A couple of things stand out in your post:

First, WCDMA (as proposed by ETSI) is a proposal for a proposal for a standard. Basically the way that I understand it the groups of ETSI have agreed that it would be a good idea to have a TDMA-CDMA system. They have submitted this idea as a proposal to the EU which still has to approve that this is a good starting place. After that happens ETSI will put some meat on the bones of this proposal. So it is hard (if not impossible) to take as a threat something that is still at least a year from becoming a proposal much less a product. This especially true as QCOM and Vodaphone announce the results of an Arthur Anderson financial review of their overlay (something that any system can do now).

Second, as someone has earlier pointed out just because someone voted for the idea of WCDMA (remember it isn't a standard yet) doesn't mean that they gave it a ringing endorsement. The only thing that this vote from ETSI means is that they were able to come to a compromise as far as what air interface they will use for UMTS. That is a long way from having a standard in hand. Their current agreement is something like saying that everyone can agree to speak English on this bulletin board. We can still have disagreement on whether to use Kings English or American Slang. If we had to agree to that we would be sunk and yet that is what ETSI still has to do.

Third, the founders of QCOM wrote their origional (Published) theses (see Gilhausen et al) on the capacity of CDMA in a mobile environment in the early 1980's. This indicates to me that they were doing research(at the theoretical level at least) since a few years before that. It takes months to years to publish a paper and quite a while before that to get the data to support your conclusions.

Fourth, when you say that the people buying into IS-95 are mostly the dregs of the communications world I would really like to know who you mean. Does this include Nokia, Motorola, Alcatel, Qualcomm, and Phillips? All of these companies make phones, infrastructure or parts for CDMA phones.

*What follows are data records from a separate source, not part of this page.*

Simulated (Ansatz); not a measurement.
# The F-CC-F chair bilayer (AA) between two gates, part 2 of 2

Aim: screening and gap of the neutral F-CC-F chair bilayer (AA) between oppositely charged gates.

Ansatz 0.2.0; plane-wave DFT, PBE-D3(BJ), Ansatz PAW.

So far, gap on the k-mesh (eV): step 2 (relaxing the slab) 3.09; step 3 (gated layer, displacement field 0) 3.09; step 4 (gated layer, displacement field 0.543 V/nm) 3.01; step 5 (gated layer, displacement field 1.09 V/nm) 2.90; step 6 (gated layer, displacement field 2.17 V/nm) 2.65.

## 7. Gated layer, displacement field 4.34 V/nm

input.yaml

Fifth, you keep on waving NTT-DoCoMo in the face of the people on this thread. Have you forgotten that the presidents of QCOM and NTT got together and agreed that whatever system NTT finally got into it would be backward compatable to IS-95 (as I remember it). Look back in the posts on this board and you will find an announcement to that effect.

I could go on for hours, but I think that more questions later would be better as this post is long enough already.